December 22, 2016 Ben Vaught

Bloomberg Government regularly publishes insights, opinion and best practices from our community of senior leaders and decision-makers. This column is written by Ben Vaught, Director of Onvia Exchange.

Although Merriam-Webster recently unveiled “surreal” as its Word of the Year for 2016, it’s looking increasingly likely that 2017 will become the true year of surrealism – the movement described nearly one hundred years ago by poet Andre Breton as existing to resolve the previously contradictory conditions of dream and reality. In the coming months, the election-year dreams of 2016 will clash with financial realities of 2017 and beyond, with few indicators whether they can be resolved, or which priorities will prevail.

At the federal level, policymakers and budget writers are preparing to fit into one budget multiple contradictory items such as massive tax cuts, nearly a trillion dollars in infrastructure investments, and unknown amounts of adjustments to defense, entitlement and other spending categories.

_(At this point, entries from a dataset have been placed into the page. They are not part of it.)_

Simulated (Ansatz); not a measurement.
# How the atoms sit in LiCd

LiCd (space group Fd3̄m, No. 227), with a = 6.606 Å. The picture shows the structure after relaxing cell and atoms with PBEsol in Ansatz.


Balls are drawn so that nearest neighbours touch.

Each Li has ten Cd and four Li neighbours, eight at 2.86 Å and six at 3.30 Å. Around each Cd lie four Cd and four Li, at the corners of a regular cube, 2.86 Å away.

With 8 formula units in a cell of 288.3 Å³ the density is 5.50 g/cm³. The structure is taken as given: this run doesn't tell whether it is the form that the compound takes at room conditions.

Within state and local governments, policy and budget writers have been dealing with their own form of surrealism for much of the past decade: the ever-increasing gap between demand for services and supply of new revenue, especially at the state level.

In this surreal environment, punctuated by heightened economic uncertainty and political unrest, business and government leaders alike are taking a deeper look at the underlying forces that will shape 2017.

2017 Economic Outlook: Modest Growth and Long-Term Uncertainty for Government Spending

Economists and investors appear to have arrived at a dual consensus regarding the economic outlook in 2017 and beyond. For 2017, modest but steady growth is expected, but beyond that timeframe the waters become significantly murkier.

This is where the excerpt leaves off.